Tuesday, August 11, 2009

inquiring minds get more confused

"I am loving the heat!" Hill wrote from a business trip to Arizona. "It is a little like standing near the open mouth of an oven. I think I could fall in love with the desert very easily. The mountains and catci are amazing!!"

"Take pictures!" I wrote back. "I want to see cacti!" Squinting at the spelling of cacti, because something in me always wants to add an extra i, as in Hawaii or Pompeii, I decided that one i is correct for pluralizing the suffix -us. Then I thought it was odd that cactus is Latinate, when a lot of our American plants, while possessing Latinate scientific names, are colloquially referred to by names of a more American, or at least Anglo-Saxon, origin. "What a weird word," I added. "'Cact.' What kind of root is that? Why is it Latinate? Now I'm going to go look it up."

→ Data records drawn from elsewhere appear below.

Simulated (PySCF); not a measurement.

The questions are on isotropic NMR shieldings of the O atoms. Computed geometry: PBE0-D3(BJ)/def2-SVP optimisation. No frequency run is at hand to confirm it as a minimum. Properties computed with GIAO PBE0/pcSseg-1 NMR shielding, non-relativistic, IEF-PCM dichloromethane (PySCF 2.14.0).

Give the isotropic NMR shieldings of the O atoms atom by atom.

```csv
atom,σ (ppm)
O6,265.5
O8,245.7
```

I sent her the email and, after a quick search on the ever-reliable dictionary.com (specifically the Word Origin & History entry), typed,

"It comes from the Greek -- kaktos (the Latin is cardoon, which sounds nothing like kaktos, but whatever, I'm not Roman) -- for the Spanish artichoke of Sicily (again, why is it Spanish if it originates in Sicily? But whatever, I'm not Greek or Spanish either) which is prickly and apparently some guy named Linnaeus in the 18th century misnomered a group of succulents 'cactus' thinking they were related to the Spanish artichoke but he was wrong."

Then I sat back and laughed for about five minutes.

Poor, misnamed, bastardized cactus and its not-cousin, the not-Spanish Sicilian artichoke.